The allocation granularity may depend on the specific system, but its likely 2MB.

You can use this test program.

//nvcc main.cu -o main
#include <iostream>
#include <cassert>

int main(){
    cudaFree(0); //init cuda context

    std::cout << "before cudaMallocHost\n";
    char* ptr;

    cudaError_t status = cudaMallocHost(&ptr, 1);
    assert(status == cudaSuccess);

    std::cout << "after cudaMallocHost\n";
    std::cout << "ptr is " << (void*)ptr << "\n";

    char* ptr2;
    std::cout << "before cudaMallocHost2\n";
    status = cudaMallocHost(&ptr2, 1);
    assert(status == cudaSuccess);

    std::cout << "after cudaMallocHost2\n";
    std::cout << "ptr2 is " << (void*)ptr2 << "\n";
}

On Linux, you can use strace ./main to see all system calls performed by your program. Initializing the cuda context up front and using std::cout before and after the cudaMallocHost, you can quickly identify the system calls relevant for you question.

write(1, "before cudaMallocHost\n", 22before cudaMallocHost
) = 22
mmap(0x7fb4b3200000, 2097152, PROT_READ|PROT_WRITE, MAP_SHARED|MAP_FIXED|MAP_ANONYMOUS, -1, 0) = 0x7fb4b3200000
...
write(1, "after cudaMallocHost\n", 21after cudaMallocHost
)  = 21
write(1, "ptr is 0x7fb4b3200000\n", 22ptr is 0x7fb4b3200000
) = 22
write(1, "before cudaMallocHost2\n", 23before cudaMallocHost2
) = 23
write(1, "after cudaMallocHost2\n", 22after cudaMallocHost2
) = 22
write(1, "ptr2 is 0x7fb4b3200200\n", 23ptr2 is 0x7fb4b3200200
) = 23

mmap maps 2097152 bytes of data.
It then sub-allocates from this mapping, returning 512-byte aligned pointers.

I’m honored that you are willing to provide assistance.

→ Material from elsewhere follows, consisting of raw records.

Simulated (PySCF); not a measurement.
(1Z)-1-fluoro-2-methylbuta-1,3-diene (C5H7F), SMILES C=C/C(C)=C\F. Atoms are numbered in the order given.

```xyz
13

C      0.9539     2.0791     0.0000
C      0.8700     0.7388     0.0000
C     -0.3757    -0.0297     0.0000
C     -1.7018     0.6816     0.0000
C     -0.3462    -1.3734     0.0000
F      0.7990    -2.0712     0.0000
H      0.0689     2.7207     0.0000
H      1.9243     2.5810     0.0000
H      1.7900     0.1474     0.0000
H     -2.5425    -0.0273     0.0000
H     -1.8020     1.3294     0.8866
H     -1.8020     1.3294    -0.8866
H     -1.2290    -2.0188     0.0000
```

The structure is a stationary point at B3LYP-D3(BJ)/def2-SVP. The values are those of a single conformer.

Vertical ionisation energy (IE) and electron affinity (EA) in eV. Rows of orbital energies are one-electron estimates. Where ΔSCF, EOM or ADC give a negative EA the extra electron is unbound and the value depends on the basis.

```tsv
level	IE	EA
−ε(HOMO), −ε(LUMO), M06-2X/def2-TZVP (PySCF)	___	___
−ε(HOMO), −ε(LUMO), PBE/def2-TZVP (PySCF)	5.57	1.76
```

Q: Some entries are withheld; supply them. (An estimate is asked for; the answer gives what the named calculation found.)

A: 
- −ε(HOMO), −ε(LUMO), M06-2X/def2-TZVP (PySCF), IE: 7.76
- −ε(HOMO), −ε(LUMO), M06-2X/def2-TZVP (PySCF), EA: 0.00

Thank you for your response. I appreciate your clarification regarding host side allocation granularity. However, my inquiry was focused on measuring the access granularity of GPU when accessing cudamallochost memory. If you have insights or suggestions on how to perform such measurements on the GPU side, I would be grateful for your guidance. Thank you again for your assistance.

The access granularity is a single byte. This must be true, because it is legal to allocate a single byte, and any larger granularity of access would result in illegal behavior in that case.

I appreciate your explanation. However, I’m still trying to grasp the concept. Could you please share your source code to help deepen my understanding? Your assistance in this matter would be greatly valued. Thank you.

One byte example:

#include <cstdio>
__global__ void k(unsigned char *d) {
  unsigned char val = *d;  // accesses data area on host
  printf("val: %u\n", (unsigned)val);
}

int main(){
  unsigned char *data;
  cudaMallocHost(&data, 1); // allocates only 1 byte
  *data = 0;
  k<<<1,1>>>(data);
  cudaDeviceSynchronize();
}

The cudaMallocHost line formally allocates only one byte of space.
The commented line in the kernel code accesses this data region. If the access/transaction size were larger than one byte (at that point in the kernel code), it would be illegal behavior in C++.

I apologize if I didn’t express my thoughts clearly. I have updated my question. Thank you very much for your willingness to help.

The kernel get has no side effect so the compiler is reducing it to a null kernel. The result is no matter what value of i you are passing the time taken is approximately the same.

PCIe standard supports 1B reads. Requests from SM L1 to L2 are in terms of 32B sectors. L2 will likely also make a request of a 32B sector. A PCIe read request is ~3 x 4B. A PCIe read response is also approximate 3 x 4B + payload (1-32B). Given the method you are making the PCIe request I would guess the minimal read granularity is 32B. The thread will only receive 1B. The L1 and L2 will have the full 32B. SYSMEM reads are not cached in GPU L2. The data passes through the L2.

get is not likely to be a useful benchmark if you execute only 1 thread. Given (a) protocol overhead, (b) maximum in flight reads from your kernel, and (c) maximum in flight reads from GPU you are unlikely to saturate PCIe so you will not see an increase in latency.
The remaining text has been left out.